Finally, centroids were computed for all classified contours using image moments, and a plausibility check was performed by verifying the expected number of shapes in each category (one circle, four triangles, and four rectangles).

3.2.3. Relative/Absolute Position Determination

Two approaches were used to determine the overall center of gravity of the MM. First, the arithmetic mean of all shape centroids was calculated. Second, the center of gravity was calculated separately for each type of geometric shape. The nomenclature for these approaches is summarized in Table 1.

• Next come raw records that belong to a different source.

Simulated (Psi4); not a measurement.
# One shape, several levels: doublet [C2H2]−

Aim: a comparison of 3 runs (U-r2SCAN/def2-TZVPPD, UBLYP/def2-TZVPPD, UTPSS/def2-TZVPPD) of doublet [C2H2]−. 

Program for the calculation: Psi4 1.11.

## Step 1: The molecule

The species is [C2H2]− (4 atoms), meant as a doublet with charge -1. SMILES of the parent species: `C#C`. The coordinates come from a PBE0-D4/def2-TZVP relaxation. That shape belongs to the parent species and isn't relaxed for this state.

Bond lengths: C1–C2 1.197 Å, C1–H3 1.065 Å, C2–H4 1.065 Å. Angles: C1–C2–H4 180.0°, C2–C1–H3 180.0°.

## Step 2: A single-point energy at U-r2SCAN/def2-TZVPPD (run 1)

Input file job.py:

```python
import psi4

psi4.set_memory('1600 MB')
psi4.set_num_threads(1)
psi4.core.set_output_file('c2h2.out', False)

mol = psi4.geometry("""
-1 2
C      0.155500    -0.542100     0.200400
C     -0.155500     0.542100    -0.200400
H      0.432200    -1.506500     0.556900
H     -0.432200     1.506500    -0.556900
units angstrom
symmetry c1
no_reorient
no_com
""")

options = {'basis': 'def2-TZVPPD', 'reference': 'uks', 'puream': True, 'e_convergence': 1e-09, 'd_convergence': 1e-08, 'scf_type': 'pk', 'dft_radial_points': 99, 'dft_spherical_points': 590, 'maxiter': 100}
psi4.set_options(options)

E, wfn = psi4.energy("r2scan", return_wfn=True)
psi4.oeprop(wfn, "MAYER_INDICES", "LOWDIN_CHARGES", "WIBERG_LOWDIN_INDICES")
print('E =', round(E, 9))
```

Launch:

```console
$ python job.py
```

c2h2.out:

Table 1. Nomenclature for position determination approaches.

Abbreviation	Description
posa	Arithmetic mean of all shape centroids
posc	Centroid of the circle
post	Arithmetic mean of the triangle centroids
posr	Arithmetic mean of the rectangle centroids

The relative coordinates of the center of gravity within the ROI can then be converted to absolute positions in the overall image by incorporating the ROI coordinates.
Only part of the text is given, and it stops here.